YOU ARE HERE: LAT HomeCollections

Southern Pacific-Santa Fe Merger Prohibited by ICC

July 25, 1986|ROBERT E. DALLOS | Times Staff Writer

NEW YORK — In a surprise move Thursday, the Interstate Commerce Commission turned down the proposed merger of the Southern Pacific and the Atchison, Topeka & Santa Fe railroads.

The commission, in a 4-1 vote, rejected the railroad consolidation because, as one member said, the anti-competitive problems outweighed the benefits to the public. The action apparently will require the holding company that owns both railroads to sell one or both of them.

The only ICC member to vote in favor of the merger Thursday was Chairman Heather Gradison. The members gave no formal reasons for their votes, and the commission has until Oct. 20 to issue its ruling--and the reasons for it--in writing.

The Santa Fe Southern Pacific Corp., which owns both of the railroads but has been required to operate them separately pending action by the commission, may then appeal the decision in the federal courts.

The consolidated railroad system would have ranked as the nation's second largest in terms of track mileage and gross revenue. (Burlington Northern is No. 1 in track mileage and CSX--a combination of the Chessie Systems and Seaboard Coast Line--is first in revenues.) It would have employed more workers (52,802) than any other American railroad.

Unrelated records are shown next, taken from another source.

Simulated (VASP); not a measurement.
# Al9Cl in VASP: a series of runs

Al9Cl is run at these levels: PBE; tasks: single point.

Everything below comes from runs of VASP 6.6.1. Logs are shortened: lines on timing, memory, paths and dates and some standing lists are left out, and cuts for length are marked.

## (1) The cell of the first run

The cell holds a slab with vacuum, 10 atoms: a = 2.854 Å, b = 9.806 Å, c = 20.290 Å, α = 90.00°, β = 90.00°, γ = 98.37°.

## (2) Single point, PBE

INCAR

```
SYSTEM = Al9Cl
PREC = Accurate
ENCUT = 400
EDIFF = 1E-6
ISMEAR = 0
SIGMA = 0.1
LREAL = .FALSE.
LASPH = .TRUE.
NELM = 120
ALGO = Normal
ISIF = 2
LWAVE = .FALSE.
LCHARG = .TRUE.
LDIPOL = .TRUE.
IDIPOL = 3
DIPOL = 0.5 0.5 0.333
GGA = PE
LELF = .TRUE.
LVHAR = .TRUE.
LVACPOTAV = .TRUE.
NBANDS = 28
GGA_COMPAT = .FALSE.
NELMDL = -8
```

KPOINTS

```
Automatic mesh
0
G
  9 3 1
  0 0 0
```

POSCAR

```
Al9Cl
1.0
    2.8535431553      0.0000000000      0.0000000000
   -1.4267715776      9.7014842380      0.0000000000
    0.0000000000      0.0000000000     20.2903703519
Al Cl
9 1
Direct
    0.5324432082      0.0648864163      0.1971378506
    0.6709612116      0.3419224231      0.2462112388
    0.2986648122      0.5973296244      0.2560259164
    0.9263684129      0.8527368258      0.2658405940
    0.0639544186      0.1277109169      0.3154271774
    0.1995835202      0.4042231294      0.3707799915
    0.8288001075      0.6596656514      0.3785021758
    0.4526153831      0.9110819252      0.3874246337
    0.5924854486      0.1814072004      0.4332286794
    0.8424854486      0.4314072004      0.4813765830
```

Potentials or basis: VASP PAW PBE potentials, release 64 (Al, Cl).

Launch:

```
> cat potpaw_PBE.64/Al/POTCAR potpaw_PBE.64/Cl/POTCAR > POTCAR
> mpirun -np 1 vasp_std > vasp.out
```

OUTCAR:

Both railroads played an important part in California's growth, drawing immigrants and industry to the state for decades after being founded in the 19th Century.

At an impromptu news conference after the 20-minute hearing of the commission in Washington, a stunned and angry John J. Schmidt, chairman of Santa Fe Southern Pacific, called the action "a horrible mistake" that would harm shippers in the Western and Southwestern United States. He conceded that "we are going to have to sell something," adding that the railroads are "good properties" that would be attractive to buyers.

In a statement issued several hours later, Schmidt said, "We felt that the proposed merger provided a private enterprise solution to a problem faced by both the Southern Pacific Transportation Co. and the AT & SF."

He added that the parent company will now concentrate on "how to redeploy our rail assets in a way that is in the best interests of our stockholders, our employees and our customers." Because the denial was so "totally unexpected," he said, "we had not developed an approved comprehensive plan for these rail assets."

Some Operations Combined

In September, 1983, the Southern Pacific Co., California's largest transportation company, announced that it planned to merge with Santa Fe Industries Inc. in a $4.9-billion deal. The merger was consummated three months later, although the two railroads continued to be operated separately. However, the new company, with nearly $6 billion in annual revenues and more than $11 billion in assets, combined the operations of its two predecessors in natural resources, forest products, real estate services and construction.

Even without the railroad combination, the combined company is a giant. It has more than 5,000 miles of pipelines, real estate and timberland holdings and mineral rights to more than 6.5 million acres of land. It is California's largest private landowner.

In March, 1984, the new company asked the ICC for approval to merge the two railroads. Several other railroads, although they did not oppose the merger, filed requests with the ICC to obtain track rights and other concessions as conditions of the merger.

Didn't Wait for Staff

The ICC ordered that the operations of the railroads remain separate and competitive while it conducted its review. Al Brown, an ICC spokesman, said the commission banned the merger before receiving any formal recommendation on the issue from its staff.

However, the Associated Press quoted Donald Shaw, acting director of the ICC's rail section, as saying that the commission staff favored the merger, although with some conditions that he said the staff believed would solve the competition problem.

The stock of Santa Fe Southern Pacific Corp. was the most actively traded Thursday on the New York Stock Exchange. A total of 3.8 million shares changed hands and the stock closed at $28, down $2.25.

Analysts generally disagreed with the decision. "I'm aghast," said Joseph B. Muldoon, railroad analyst with the Philadelphia brokerage firm of Janney Montgomery Scott. "Here we have one railroad, Southern Pacific, that is . . . marginal (in terms of profitability), merging with another railroad, Santa Fe, that in recent years has not been all that profitable.

"This was a natural merger (in which) you could have abandoned several thousand miles of track and concentrated on the more direct routes and provided improved service to the shipper. I think it is a negative for the two railroads. I'm not going to predict bankruptcy for either one, but I think that both will be in a continual marginal status."